PAYG Withholding Non-Compliance Bill 2012
The Tax Laws Amendment Bill and the Pay-As-You-Go (PAYG) Withholding Non-Compliance Tax Bill 2012 received Royal Assent on 29 June 2012 and introduced a new regime of directors’ obligations (and potential increased personal liability) to meet PAYG withholding and superannuation guarantee charge obligations.
This new legislation increased the regulatory burden on company directors and increased the risk that directors will be exposed to a personal liability for certain company liabilities.

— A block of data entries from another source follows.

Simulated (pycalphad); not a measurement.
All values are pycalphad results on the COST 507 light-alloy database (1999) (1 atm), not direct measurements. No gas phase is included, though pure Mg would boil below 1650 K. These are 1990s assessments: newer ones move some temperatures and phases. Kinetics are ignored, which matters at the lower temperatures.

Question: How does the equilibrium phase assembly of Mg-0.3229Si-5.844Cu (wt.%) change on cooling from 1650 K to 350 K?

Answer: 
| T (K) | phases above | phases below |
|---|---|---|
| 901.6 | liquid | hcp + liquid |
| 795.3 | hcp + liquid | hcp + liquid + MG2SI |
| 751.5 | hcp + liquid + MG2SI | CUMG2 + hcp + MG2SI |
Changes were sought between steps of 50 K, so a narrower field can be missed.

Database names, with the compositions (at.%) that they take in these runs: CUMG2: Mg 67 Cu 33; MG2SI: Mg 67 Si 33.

What was the law before the changes?
The current director penalty regime makes a director liable to a tax penalty where an amount withheld under the PAYG regime (such as tax withheld from employee wages) is not paid to the ATO. The penalty imposed is equal to the amount withheld but not paid. The debt previously could not be recovered from the director by the ATO until a Director Penalty Notice (DPN) had been issued and expired without the director taking up one of the three available options, including the payment of debt, liquidation or administration of the company, within the 21 day action period.
What are the changes?
The new law extends the current director penalties to:
- Now include unpaid superannuation obligations;
- Remove the ability for a director to discharge a director penalty by placing the company into voluntary administration or liquidation where the PAYG Withholding or superannuation guarantee charge amounts remain unpaid and unreported 3 months after their due date;
- Deny directors and in certain circumstances, associates of directors, the ability to claim personal tax credits if the company has failed to pay amounts withheld.
If the company entered an insolvency administration or liquidation prior to the commencement of the legislation, any director penalties (aside from those already subject to a DPN issued more than 21 days previously), would have been extinguished, and so they would not have been affected by the 3-month ‘lockdown measure’.
These director penalties are effectively extinguished in those circumstances. It is important to appreciate that this ‘lockdown’ measure applies on a lodgment-by-lodgment basis. Lodging one BAS return more than 3 months late does not lead to automatic personal liability for directors for all outstanding PAYG debts.
Lodging one BAS return more than 3 months late does not lead to automatic personal liability for directors for all outstanding PAYG debts.
It would appear however that where a PAYG liability, arising out of say a 2008 tax year, has not been reported within 3 months of its due date, and has never been paid (and where the company did not enter into insolvency administration prior to 30 June 2012), the associate director penalty will no longer be able to be remitted by the company’s director placing the company into voluntary administration or liquidation.
The only real option that will remain is for either the company or its director (personally) to pay the amount due under the DPN.
How does this affect me?
Under this new regime, it is more imperative that directors act promptly to deal with their company’s affairs once it may be insolvent, given that if the company is more than 3 months in arrears, then its payment and lodgment obligations, the DPN cannot be avoided by the appointment of a voluntary administrator or liquidator.
Personal liability for directors will be minimised by ensuring all lodgements are made within 3 months of their due date. Directors will retain their ability to avoid personal liability by acting to appoint a voluntary administrator or liquidator within 21 days of the date of the DPN, only if all the lodgements had been made within the 3 months of their due date.